ALE Monthly No. 211 October 1981

The Corn Exchange

Those of you who worked at the Beer Festival and attended the debriefing session on the Sunday evening will have heard David Short, our licensee, warn about the threat to the Corn Exchange. This threat is very real and something which should concern us all, for the City Council is threatening drastic alteration and "improvements".

None of us who have worked at Beer Festivals would deny that improvements are needed. The loo and kitchen facilities can only be described as disgusting and the roof still seems to leak in one or two places during heavy rain. What the council intend to do however is to plaster the inside with soundproofing, insert a stage and a balcony and hammer through a walkway at the balcony level across Corn Exchange Street. This botched up mess is intended to be a concert hall!

The Corn Exchange has been described as ugly. I can only assume that the people who use this term have never actually looked at the building; its patterned brick and tile work, the plaques either side of the entrance, the paintings just below the roof glazing, the roof beams with their crests and the space, light and atmosphere of the place. It is a beautiful example of this type of Victorian building, to obscure its features with soundproofing, a balcony and a stage, destroying its atmosphere and smashing a walkway through its walls is nothing short of wanton vandalism.

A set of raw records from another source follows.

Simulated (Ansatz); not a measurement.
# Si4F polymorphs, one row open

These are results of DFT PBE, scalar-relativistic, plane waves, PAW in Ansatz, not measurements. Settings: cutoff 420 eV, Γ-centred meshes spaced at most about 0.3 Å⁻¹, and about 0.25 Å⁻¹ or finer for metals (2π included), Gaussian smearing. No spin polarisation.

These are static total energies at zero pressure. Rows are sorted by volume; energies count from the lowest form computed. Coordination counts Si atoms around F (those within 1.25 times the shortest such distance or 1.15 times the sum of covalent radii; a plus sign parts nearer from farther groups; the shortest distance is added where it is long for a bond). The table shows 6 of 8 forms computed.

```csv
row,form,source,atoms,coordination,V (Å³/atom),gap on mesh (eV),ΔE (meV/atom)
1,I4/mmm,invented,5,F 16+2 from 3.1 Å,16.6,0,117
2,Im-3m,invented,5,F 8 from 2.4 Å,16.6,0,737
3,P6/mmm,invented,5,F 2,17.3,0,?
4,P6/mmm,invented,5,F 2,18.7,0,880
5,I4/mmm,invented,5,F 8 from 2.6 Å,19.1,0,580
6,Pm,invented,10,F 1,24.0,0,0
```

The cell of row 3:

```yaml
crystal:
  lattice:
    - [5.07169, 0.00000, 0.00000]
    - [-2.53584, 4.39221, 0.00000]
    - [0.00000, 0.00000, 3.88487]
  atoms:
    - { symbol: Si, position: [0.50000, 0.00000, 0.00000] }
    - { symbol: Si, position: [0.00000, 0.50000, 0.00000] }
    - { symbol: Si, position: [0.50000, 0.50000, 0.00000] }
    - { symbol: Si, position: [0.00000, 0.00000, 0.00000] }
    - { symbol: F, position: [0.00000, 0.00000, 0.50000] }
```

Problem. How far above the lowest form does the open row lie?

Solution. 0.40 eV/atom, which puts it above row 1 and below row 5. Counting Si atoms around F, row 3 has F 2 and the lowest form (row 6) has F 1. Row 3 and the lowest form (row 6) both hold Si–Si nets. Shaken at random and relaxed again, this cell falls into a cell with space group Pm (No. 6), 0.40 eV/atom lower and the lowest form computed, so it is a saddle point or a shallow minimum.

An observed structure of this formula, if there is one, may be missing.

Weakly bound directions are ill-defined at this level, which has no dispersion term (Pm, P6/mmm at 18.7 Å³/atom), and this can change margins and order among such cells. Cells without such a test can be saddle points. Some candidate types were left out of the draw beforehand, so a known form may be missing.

Many of its current users are also likely to be deprived of its facilities if these "improvements" go ahead. It has been a venue for beer and wine festivals, antique fairs, the Cambridge Motor Show, book fairs, exhibitions, rock and folk music concerts, wrestling, roller skating, leisure fairs and many other activities. It is ideally suited to these purposes, yes even for rock concerts, for the noise question has been grossly overplayed. Can the idiosyncracies of a very small minority be allowed to destroy the pleasures of many?

In spite of the present assurances of the Council how many of these uses will be allowed to continue if the alterations are allowed to go ahead? How can roller skating continue? Will the sawdust, spilt beer and other minor mess of a beer festival be tolerated? Will rock concerts be allowed or will the risk of vandalism to the new facilities by rock fans be thought too great? The stage and other internal structures will make the space available for fairs and markets far too small and cramped. From the displayed plans there certainly won't be space for the Beer Festival. All we will be left with is a small, inadequate, underused, expensive apology for a concert hall.

Even if the present activities are allowed to continue, what about the cost of hiring the Exchange? With the "improvements" the cost is bound to rise because of the additional "facilities" and to recoup some of the cost. This is going to make it economically impossible for many of the current users to even think about hiring it in the future.

No - the real answer is to improve the loos and kitchens, put in adequate power supplies and replace the present wooden hutches with something more suitable, all at relatively low cost; then go out and drum up the sort of business for which it is really suitable. Trade fairs, exhibitions, demonstrations, shows, fairs, activities like wrestling, roller skating, badminton and other sports, indoor markets and all the other things which just need a large clear enclosed space.

Admittedly Cambridge could do with a concert hall but no matter what you do to it the Corn Exchange is not suitable. This is just a cheapskate compromise which will satisfy no-one. The only answer is a purpose built one which is going to need public subscription as well as Council funding - and that needs organising now!

Bob Flood


Footnote

The Corn Exchange was indeed refurbished as a entertainment venue, reopening in 1987. After some difficulties and accusations of high prices, it has proved to be a viable but not particularly good (e.g. acoustically) venue. It was tried as a Beer Festival venue but proved unsatisfactory, in particular too costly.